The affidavit filed by the Centre said, “It has to be ensured adequately that marital rape does not become a phenomenon which may destabilise the institution of marriage apart from being an easy tool for harassing the husbands.”

“If all sexual acts by a man with his own wife will qualify to be marital rape, then the judgment as to whether it is a marital rape or not will singularly rest with the wife. The question is what evidences the courts will rely upon in such circumstances as there can be no lasting evidence in case of sexual acts between a man and his own wife,” it added.

The Centre stressed that marital rape is not defined in any law. However, rape is defined under Section 375 of the Indian Penal Code. Defining marital rape would call for a broad-based consensus of the society, it said. “What may appear to be marital rape to an individual wife, it may not appear so to others. As to what constitutes marital rape and what would constitute marital non-rape needs to be defined precisely before a view in its criminalisation is taken,” the affidavit added.

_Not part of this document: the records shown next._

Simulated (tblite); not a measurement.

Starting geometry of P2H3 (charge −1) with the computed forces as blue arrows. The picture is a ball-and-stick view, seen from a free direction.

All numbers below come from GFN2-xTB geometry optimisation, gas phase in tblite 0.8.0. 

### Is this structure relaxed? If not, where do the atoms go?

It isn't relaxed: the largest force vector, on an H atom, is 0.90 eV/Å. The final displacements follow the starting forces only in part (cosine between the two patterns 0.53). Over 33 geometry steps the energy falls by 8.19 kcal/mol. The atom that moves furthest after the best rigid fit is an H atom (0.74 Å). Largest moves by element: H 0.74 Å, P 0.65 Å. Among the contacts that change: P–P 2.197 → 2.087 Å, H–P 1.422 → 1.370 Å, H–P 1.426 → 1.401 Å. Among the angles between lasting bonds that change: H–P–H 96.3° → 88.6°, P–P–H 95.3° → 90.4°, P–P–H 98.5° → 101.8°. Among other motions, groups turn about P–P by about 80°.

Just because other countries, mostly Western, have criminalised marital rape does not necessarily mean India should also follow them blindly. The government cannot criminalise marital rape as India has its own unique problems like illiteracy, lack of financial empowerment of majority of females, the mindset of the society, vast diversity in the cultures of states which implement the criminal law, and poverty etc.

Centre’s response came on petitions filed by NGO RIT Foundation, All India Democratic Women’s Association and a marital rape victim. They challenged the exception to rape under Section 375 and Section 376B as unconstitutional.